Droughts are scattered around and typically agriculture gets first priority. But, as RT.com reports Fracking is causing problems.
Fracking is occurring in several counties in Arkansas, Colorado, New Mexico, Oklahoma, Texas, Utah and Wyoming, which are currently suffering a severe drought, the Associated Press reports. Although the procedure requires less water than farming or overall residential uses, it contributes to the depletion of an already-scare resource.
Some oil and gas companies manage to drain states of their water supply without spending any money, by depleting underground aquifers or rivers. But when unable to acquire the resource for free, the corporations can purchase large quantities at hefty prices.
“There is a new player for water, which is oil and gas,” Colorado farmer Kent Peppler told AP, noting that he is fallowing some of his corn fields because he can’t afford to irritate them. “And certainly they are in a position to pay a whole lot more than we are.”

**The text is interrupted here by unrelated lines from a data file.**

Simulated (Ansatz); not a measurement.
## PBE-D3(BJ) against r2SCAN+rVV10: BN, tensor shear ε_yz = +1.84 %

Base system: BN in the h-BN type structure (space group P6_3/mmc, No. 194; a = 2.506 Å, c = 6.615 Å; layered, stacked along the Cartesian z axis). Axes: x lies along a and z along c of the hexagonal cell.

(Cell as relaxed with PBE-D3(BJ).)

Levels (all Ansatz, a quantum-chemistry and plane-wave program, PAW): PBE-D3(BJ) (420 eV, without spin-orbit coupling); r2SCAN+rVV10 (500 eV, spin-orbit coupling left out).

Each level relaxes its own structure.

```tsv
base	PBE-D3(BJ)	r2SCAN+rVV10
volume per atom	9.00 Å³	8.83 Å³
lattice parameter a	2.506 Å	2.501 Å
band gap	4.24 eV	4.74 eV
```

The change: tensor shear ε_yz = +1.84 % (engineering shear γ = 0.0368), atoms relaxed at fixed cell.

Peppler, president of the Rocky Mountain Farmers Union, said that the price of water has skyrocketed since oil companies have moved in. The Meade, Colo. Farmer said he used to pay $9 to $100 per acre-foot of water at city-held auctions, but that energy companies are now buying the excess supplies for $1,200 to $2,900 per acre-foot.
NPR has a good post on Water Wars.
Very few, but some of the smartest data center people look at the water rights for their data center. Do you?
In an arid place like the Klamath Basin, there often isn't enough water available for everyone who has a right to use it. And the person with the oldest water right gets all the water they are entitled to first.